A ‘Fight Club’ remake, starring only accountants

The Big Four accounting firms have long been criticized for the conflict of interest baked into their model of combining audit and consulting. A battle over who should be Deloitte LLP’s next U.S. chief raises awkward questions about the governance of these partnerships too.

Deloitte’s U.S. arm — the biggest part of the global firm — is making a mess of deciding who, if anyone, will replace Cathy Engelbert when her four-year term expires in May. At issue is whether she should get another go. Deloitte’s board recently decided she shouldn’t, prompting a backlash from the partnership, the Wall Street Journal reported last week. The row and the leak at the very start of the process are pretty unusual.

The CEO selection is meant to be transparent and democratic for the firm’s thousands of partners. But the ruckus has drawn attention to the power that the 21-strong board has in taking decisions in private that limit the choices available to the wider partnership.

The process is meant to go like this: The U.S. board devises a long-list, and a subcommittee then canvasses opinion among the partners. Months of back-and-forth later, the partnership formally votes on a new leader. The snag is that the board determines that initial roster, and it’s not clear how it forms its view.

Few CEOs actually serve a second term — although Mike Cook served three in the 1990s. Even so, it’s not hard to see why some partners might be angry at being denied that option. Deloitte U.S. is performing well: Revenue grew 8 percent in 2016 and 6 percent last year. Engelbert’s success and apparent popularity can only help efforts to attract and retain talented women in senior roles.

There must be some disagreement between Engelbert and the board. It’s tempting to assume this has something to do with the age-old clash between auditors and consultants. Engelbert used to run the audit practice. The board is chaired by a consulting partner, Mike Fucci, and happens to include Deloitte’s global CEO Punit Renjen, another career consultant.
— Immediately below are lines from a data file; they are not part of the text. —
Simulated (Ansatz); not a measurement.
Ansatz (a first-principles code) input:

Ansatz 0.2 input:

But not every argument in the Big Four can be viewed through this prism. It’s not clear that the push-back from the partnership reflects an audit-consultancy turf war. The tangle may boil down to a simple power struggle or personality clash.

Constructive disagreements among directors are a good thing. A board where decisions are reached by groupthink or “yes men” is useless. Deloitte’s U.S. board should be able to live with internal challenge.

But a fundamental disagreement between board and partnership is another matter. The board’s authority rests on the trust of the partners. If the backlash over Engelbert’s non-candidacy reflects the view of the wider firm and the board ignores it, Deloitte U.S. will be a partnership in name only.

Deloitte CEO Cathy Engelbert addressing a meeting of NASBA in late 2017.